Abstract: In this paper, we present a Music Genre Classification System that utilizes Natural Language Processing (NLP) and Machine Learning techniques to predict the genre of a song solely based on its lyrical content. Unlike traditional audio-based classification methods, this approach focuses on the textual features of lyrics, enabling faster and more resource-efficient analysis. The system begins with data acquisition from publicly available song lyrics datasets, followed by rigorous text preprocessing involving tokenization, Stopword removal, and lemmatization to standardize input data. Feature extraction is performed using the Term Frequency–Inverse Document Frequency (TF-IDF) technique to represent textual information numerically, preserving the contextual importance of words.

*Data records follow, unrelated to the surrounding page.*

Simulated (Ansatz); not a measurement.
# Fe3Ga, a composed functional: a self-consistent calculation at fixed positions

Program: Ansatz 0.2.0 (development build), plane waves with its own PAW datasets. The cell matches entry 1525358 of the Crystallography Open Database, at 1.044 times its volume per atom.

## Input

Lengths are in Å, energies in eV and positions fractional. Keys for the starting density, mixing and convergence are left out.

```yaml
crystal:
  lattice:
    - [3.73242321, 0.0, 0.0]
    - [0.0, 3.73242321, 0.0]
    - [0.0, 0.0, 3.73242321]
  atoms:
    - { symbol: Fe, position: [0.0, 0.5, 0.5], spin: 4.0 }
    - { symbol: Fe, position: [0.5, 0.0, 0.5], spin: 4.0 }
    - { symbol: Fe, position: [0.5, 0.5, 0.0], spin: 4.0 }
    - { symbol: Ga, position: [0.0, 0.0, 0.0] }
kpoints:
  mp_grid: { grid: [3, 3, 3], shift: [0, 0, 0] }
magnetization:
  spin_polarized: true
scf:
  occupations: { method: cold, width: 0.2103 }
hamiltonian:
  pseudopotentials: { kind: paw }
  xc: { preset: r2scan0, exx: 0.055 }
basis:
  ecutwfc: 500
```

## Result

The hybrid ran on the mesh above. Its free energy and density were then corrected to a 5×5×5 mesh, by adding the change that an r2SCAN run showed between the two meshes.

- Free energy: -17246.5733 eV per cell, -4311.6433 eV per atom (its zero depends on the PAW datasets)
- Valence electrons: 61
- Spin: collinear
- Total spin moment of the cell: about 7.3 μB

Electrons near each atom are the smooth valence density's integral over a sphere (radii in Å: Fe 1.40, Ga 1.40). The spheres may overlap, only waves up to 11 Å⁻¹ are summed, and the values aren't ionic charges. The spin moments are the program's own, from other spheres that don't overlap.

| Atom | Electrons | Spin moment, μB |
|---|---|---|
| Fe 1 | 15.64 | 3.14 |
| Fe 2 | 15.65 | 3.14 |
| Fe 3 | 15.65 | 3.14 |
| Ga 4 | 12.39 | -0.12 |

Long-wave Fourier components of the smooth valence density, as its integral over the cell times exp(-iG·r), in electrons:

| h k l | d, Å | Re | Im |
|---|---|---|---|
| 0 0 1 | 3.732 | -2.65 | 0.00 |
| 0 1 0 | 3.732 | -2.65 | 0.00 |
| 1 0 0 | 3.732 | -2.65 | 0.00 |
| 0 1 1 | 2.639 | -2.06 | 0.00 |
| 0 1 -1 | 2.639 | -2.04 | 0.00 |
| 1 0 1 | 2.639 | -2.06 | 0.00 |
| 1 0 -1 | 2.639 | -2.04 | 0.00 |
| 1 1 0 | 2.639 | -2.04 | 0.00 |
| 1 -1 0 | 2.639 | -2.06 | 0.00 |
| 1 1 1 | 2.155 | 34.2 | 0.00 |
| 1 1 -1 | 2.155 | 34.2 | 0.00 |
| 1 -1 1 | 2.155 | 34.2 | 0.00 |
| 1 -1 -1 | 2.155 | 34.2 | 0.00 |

The processed data is then used to train a supervised machine learning model, specifically Logistic Regression, which learns distinctive linguistic and stylistic patterns associated with different genres such as Pop, Rock, Hip-Hop, and Country. Model evaluation was carried out using metrics like accuracy, precision, recall, and F1-score, achieving an overall accuracy of approximately 85%. A user-friendly web interface was developed using Streamlit to allow real-time lyric input and instant genre prediction.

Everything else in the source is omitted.